Rituals welcoming the end of winter and the entrance of spring were common among the Celtics and Germanic people of ancient times. The celebration of May Day, another cross-quarter day marked among the pagans living in the Northern Hemisphere, has been pictured as children happily dancing around a Maypole, their hands clutching a bright colored ribbon attached to the pole.

Maypoles were popular throughout Europe. During the May Day celebration, people danced around the pole. Often a brass band was playing. The practice was abandoned and in some cases declared illegal after Christianity arrived.

The name May Day took on a new meaning during the Nineteenth Century when working class people engaged in a struggle to force employers to improve working conditions. Workers sought eight-hour work days, safer working conditions and better pay.

The Federation of Organized Trades and Labor Unions, during its national convention in Chicago in 1884, marked May 1, 1886, to be the date when a legal day of labor would be no more than eight hours. The next year, in 1885, various Knights of Labor locals backed up that proclamation and threatened to support the idea of an eight-hour work day by strikes and demonstrations.

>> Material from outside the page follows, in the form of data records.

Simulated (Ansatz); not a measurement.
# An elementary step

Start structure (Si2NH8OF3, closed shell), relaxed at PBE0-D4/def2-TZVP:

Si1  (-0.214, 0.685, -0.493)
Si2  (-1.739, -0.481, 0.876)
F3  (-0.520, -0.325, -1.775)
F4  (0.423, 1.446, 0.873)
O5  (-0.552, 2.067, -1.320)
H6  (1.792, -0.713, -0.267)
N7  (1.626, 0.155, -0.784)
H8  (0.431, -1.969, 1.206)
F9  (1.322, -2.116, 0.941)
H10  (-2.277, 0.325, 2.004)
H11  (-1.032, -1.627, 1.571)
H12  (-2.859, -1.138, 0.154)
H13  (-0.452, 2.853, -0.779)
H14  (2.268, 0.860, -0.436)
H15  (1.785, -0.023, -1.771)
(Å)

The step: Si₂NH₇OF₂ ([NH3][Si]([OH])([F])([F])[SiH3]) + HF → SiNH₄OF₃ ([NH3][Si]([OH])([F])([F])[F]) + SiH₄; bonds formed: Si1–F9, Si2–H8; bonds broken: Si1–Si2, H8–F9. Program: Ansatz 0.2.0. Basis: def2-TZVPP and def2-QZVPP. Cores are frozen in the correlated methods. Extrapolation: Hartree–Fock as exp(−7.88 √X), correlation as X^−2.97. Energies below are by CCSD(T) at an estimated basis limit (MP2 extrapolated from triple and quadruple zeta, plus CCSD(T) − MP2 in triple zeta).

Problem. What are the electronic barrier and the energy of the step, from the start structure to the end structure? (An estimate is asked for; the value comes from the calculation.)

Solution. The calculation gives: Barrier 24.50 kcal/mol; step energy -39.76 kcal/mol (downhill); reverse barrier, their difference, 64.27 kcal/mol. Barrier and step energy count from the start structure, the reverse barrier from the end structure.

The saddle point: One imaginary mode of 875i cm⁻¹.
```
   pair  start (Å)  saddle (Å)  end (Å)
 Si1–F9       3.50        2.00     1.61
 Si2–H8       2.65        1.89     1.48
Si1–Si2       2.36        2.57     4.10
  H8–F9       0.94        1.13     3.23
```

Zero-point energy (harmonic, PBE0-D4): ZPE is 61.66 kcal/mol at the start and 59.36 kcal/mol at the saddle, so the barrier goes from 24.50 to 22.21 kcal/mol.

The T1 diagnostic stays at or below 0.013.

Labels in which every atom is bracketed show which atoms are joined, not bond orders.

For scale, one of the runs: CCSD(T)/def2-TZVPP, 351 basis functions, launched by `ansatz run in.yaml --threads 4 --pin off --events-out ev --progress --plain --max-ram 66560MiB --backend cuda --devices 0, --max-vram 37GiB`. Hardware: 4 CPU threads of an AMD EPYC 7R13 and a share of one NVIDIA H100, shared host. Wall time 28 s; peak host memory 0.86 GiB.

When the big day arrived, more than 300,000 workers in 13,000 businesses in the United States walked off their jobs in what became the first May Day event in history. The epicenter for the union strikers was Chicago, where 40,000 workers struck their jobs. There were demonstrations and fiery speeches in the streets. 

The protests grew. More and more workers walked off their jobs in the following days. Then on May 3, 1886, the police intervened at the McCormick Reaper Works where the Steelworkers Union workers were striking. Police used clubs, the strikers responded by throwing rocks, and finally the police began firing into the crowd. Two workers died and many others were injured in what is still remembered as the Haymarket Massacre.

The capitalists despised what became known as an anarchist movement. The media supported big business interests and anarchism became synonymous with socialism and un-American activity.

The unions in America and throughout Europe grew in power and helped create what has been called the Middle Class. May Day evolved into International Workers Day. But as we all know, big corporate powers have slowly eroded the power of the unions. With international trade agreements that have allowed large industrial corporations to move operations overseas in search of cheap non-union labor, shipments of goods into North America without paying tariffs, and with the invention of “right-to-work” states (where workers are not required to join unions to have jobs), unions are disappearing. And with them are going the Middle Class.

The significance of May Day has been all but lost.